RepLab

RepLab is a competitive evaluation exercise for Online Reputation Management systems organized as an activity of CLEF. RepLab 2013 focused on the task of monitoring the reputation of entities (companies, organizations, celebrities, etc.) on Twitter. The monitoring task for analysts consists of searching the stream of tweets for potential mentions to the entity, filtering those that do refer to the entity, detecting topics (i.e., clustering tweets by subject) and ranking them based on the degree to which they signal reputation alerts (i.e., issues that may have a substantial impact on the reputation of the entity). The RepLab 2013 task is defined, accordingly, as (multilingual) topic detection combined with priority ranking of the topics, as input for reputation monitoring experts. The detection of reputational polarity (does the tweet have negative/positive implications for the reputation of the entity?) is an essential step to assign priority, and was evaluated as a standalone subtask.

Tasks

Participants presented systems that attempted the full monitoring task (filtering + topic detection + topic ranking) or modules that contributed only partially to solve the problem. Possible modules are related to the following components of the whole reputation management task:

  1. Filtering: Systems were asked to determine which tweets are related to the entity and which are not, for instance, distinguishing between tweets that contain the word "Stanford" referring to the University of Stanford and filtering out tweets about Stanford as a place. Manual annotations were provided with two possible values: related/unrelated.
  2. Reputational polarity: The goal was to decide if the tweet content has positive or negative implications for the company's reputation. Manual annotations are: positive/negative/neutral.
  3. Topic Detection: Systems were asked to cluster related tweets about the entity by topic with the objective of grouping together tweets referring to the same subject.
  4. Assigning priority: The full task involved detecting the relative priority of topics. So as to be able to evaluate priority independently from the clustering task, we evaluated the subtask of predicting the priority of the cluster a tweet belongs to.

Data

RepLab 2013 dataset uses Twitter data in English and Spanish (more than 142,000 tweets). The balance between both languages depends on the availability of data for each of the entities included in the dataset. The corpus consists of a collection of tweets referring to a selected set of 61 entities from four domains: automotive, banking, universities and music/artists. The domain selection was done to offer a variety of scenarios for reputation studies.

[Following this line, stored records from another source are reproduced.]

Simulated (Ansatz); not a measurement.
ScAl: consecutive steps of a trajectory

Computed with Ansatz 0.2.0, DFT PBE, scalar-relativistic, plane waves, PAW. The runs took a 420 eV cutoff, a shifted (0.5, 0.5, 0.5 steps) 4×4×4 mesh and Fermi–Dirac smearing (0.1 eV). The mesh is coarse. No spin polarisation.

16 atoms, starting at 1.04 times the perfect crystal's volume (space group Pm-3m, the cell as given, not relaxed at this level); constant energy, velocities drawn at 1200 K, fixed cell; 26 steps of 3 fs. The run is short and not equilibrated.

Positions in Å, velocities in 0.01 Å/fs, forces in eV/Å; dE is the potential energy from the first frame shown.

Crawling was performed during the period from the 1st June 2012 till the 31st Dec 2012 using the entity’s canonical name as query. For each entity, at least 2,200 tweets are collected: at least 700 tweets at the beginning of the timeline are used as training set, and at least 1,500 last tweets are reserved for the test set. The corpus also comprises additional background tweets for each entity (up to 50,000 tweets, with a large variability across entities). This distribution was set in this way to obtain a temporal separation (ideally of several months) between the training and test data.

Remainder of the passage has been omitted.